Mick Jagger: “I know Desmond, yeah.”
The TV Guy (thanks!) blogs his interview with Jimmy Fallon, who describes the surreality of working with Mick Jagger. JF talks about how he coached Mick on how to play Desmond Hume…with pics of HIC to boot!
Yay for pop culture icons parodying pop culture!!
Are you talking to me? Jimmy Fallon on Conan, Craig Ferguson, the Mick, things that bite and Robert De Niro.
Jimmy Fallon says his Late Night gig is “the most fun job in the whole wide world,” but that doesn’t mean he isn’t aware of the potential pitfalls.
“People are always saying, ‘Would you want to host The Tonight Show?’ and I always say, ‘The one thing I’ve learned’ — because I’m filling in the shoes of David Letterman and Conan O’Brien — ‘from those guys is that hosting Late Night is the one-way ticket to not hosting The Tonight Show.'”
Ah, yes. Coco.
“Listen,” Fallon said, responding to my question at the summer meeting of the TV Critics Association in Beverly Hills, Calif. “If it wasn’t for Conan, I wouldn’t have this job. He kicked butt for 16 years, 17 years doing Late Night, and then I came in. So I owe him a lot. When we followed him on his last night, we just wanted to treat him with respect. But our number one job is also to make people laugh, so we had to walk a fine line there. We sang Voice to the Man and I poured a 40-ounce on the stage in his honour, and it kind of worked because it paid respect, but it was also funny.”
Fallon is riding a whirlwind of good will and glad fortune at the moment. Somehow, the late-night controversy left him unscathed: His ratings are solid, and he has drawn the younger audience his former Saturday Night Live colleagues always said he would. Together with his time-period rival Craig Ferguson, Fallon emerged as the good guy in the whole Conan-Leno mess.
“I just kept my head down and kept working hard and looking for the next joke,” Fallon explained, quietly. “I wasn’t really in the mix. I just stuck to my thing. I had good people, like Lorne Michaels, giving me advice.”
Ferguson is a class act, Fallon allows.
“He did a bit recently, where he put on a Mickey Mouse glove and said, ‘I want to wave at Jimmy Fallon,’ and he waved at me. And somebody called and said, ‘Are you going to wave back at Craig Ferguson?’ And I go, ‘I don’t know what this is but, yeah, sure. What does he want me to do?’ I talked to him, and we had a great conversation. God, he’s just a nice guy. And he’s a funny dude. As far as show-wise, we’re two totally different shows.”

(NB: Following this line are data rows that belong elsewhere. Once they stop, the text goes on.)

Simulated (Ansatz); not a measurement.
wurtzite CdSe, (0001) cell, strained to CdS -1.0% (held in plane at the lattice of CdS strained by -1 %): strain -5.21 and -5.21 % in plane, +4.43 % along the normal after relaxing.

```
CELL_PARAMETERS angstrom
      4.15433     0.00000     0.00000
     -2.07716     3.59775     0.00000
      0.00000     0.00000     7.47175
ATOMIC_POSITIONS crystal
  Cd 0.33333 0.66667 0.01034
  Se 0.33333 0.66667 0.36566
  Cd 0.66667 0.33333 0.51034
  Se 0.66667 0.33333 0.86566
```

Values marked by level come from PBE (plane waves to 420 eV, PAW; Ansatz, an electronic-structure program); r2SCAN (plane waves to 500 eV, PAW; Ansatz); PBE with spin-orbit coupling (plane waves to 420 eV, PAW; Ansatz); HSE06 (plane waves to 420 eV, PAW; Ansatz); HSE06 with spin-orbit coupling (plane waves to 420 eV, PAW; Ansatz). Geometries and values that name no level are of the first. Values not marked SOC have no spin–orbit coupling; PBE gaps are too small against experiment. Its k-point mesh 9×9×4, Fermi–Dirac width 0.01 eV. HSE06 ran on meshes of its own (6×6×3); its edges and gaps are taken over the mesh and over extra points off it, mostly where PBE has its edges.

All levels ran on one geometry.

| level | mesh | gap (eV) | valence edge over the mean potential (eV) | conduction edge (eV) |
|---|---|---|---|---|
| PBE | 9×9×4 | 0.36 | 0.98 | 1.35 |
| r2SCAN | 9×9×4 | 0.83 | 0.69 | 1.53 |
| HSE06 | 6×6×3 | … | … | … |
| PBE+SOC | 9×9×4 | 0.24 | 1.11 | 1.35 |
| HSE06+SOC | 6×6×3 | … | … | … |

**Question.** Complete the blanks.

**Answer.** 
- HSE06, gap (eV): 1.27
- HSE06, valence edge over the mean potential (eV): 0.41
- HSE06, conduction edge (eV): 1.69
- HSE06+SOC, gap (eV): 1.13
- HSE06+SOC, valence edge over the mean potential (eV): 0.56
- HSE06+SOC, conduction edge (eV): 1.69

Fallon says Late Night has been a blessing. He’s allowed be serious, when the occasion calls for it. He’s allowed to be goofy, when he wants to be. And he’s allowed to be nutty and just go nuts on occasion.
“I was a human celery stalk. I jumped into the world’s largest Bloody Mary. And then Horatio Sanz jumped in after me. He came and tackled me. He jumped in. It was real vodka, everything. It was an actual functioning Bloody Mary — with ice cubes. Which we really didn’t need. It was fun. It was like we were actually drinking it, but I swam in it.”
Fallon says the moment you realize you’re a real, live late-night talk-show host is the moment someone brings animals that can bite onto the set.
“You just think of all those Johnny Carson moments when a yak peed on him.”
One of Fallon’s Late Night highlights was the night Mick Jagger agreed to do a parody of Lost as Desmond Hume, the hapless character played by Henry Ian Cusick who is forever destined to punch a combination of numbers into a computer, or else the mystery island will blow up real good.
“That was one of the most surreal weeks of my life, just doing comedy with Mick Jagger,” Fallon recalled. “He’s going, ‘Now why am I screaming? Why am I yelling, doing that?’ And I go, ‘Well, it’s just this guy, Desmond.’ He goes, ‘I know Desmond, yeah.’ He loves Lost. He’s like, ‘Why am I not typing? Why am I yelling?’ And I go, ‘Because you’re funny when you yell.’ He’s like, ‘All right. I don’t get it, but—’ And then he did it, and everyone laughed. And he went, ‘Oh, I got it now.’
“We made him do Pros & Cons, and he was like, ‘I don’t want to do this joke about KFC Double Down.’ I go, ‘Trust me. Just you saying you like KFC Dpuble Down will get a laugh.’ And he’s like, ‘I don’t think so.’ I go, ‘Mick, why are you fighting me on this? I swear — just try it.’ So he did it, and everyone laughed. He was like, ‘The Rolling Stones will not sell out unless it’s for a KFC Double Down. I mean, it’s two chicken breasts with bacon in-between. Come on, man. That’s crazy, crazy delicious.’ And he nailed it. One of the biggest laughs we ever got.”
Fallon has had the occasional non-starter, too, but he’s survived. Robert De Niro was the marquee guest on Fallon’s first show, but it wasn’t terrific.
“First of all,” Fallon said, “I just want to say how cool Robert De Niro was to come on the show. He had nothing to promote. He just did it because he’s a New Yorker, and he did me a favour.
“That being said, he does not like to talk. It’s a lot of head-bobbing and one-word answers.”
Fallon says he booked De Niro for his first show because he wanted a baptism by fire right off the top, as it were.
“Jump into the fire, baby — let’s see what it’s going to be. There are so many things now I wish I had done. I could have made the temperature cooler, because I was sweating so much flop sweat during that first show it was like I just came off a water slide. Oh my God. I was so dewy during that interview. I was like, ‘Waaa.’
“My mom and dad wanted to come to the first show. I was like, ‘Can’t you come to the 10th show? Can’t you come to any show but the first?’ It’s worked out, though.
“We’re a different breed of show. Our show is friendly. We’re a very positive show. We always have been. That’s just who we are. It’s who I am.”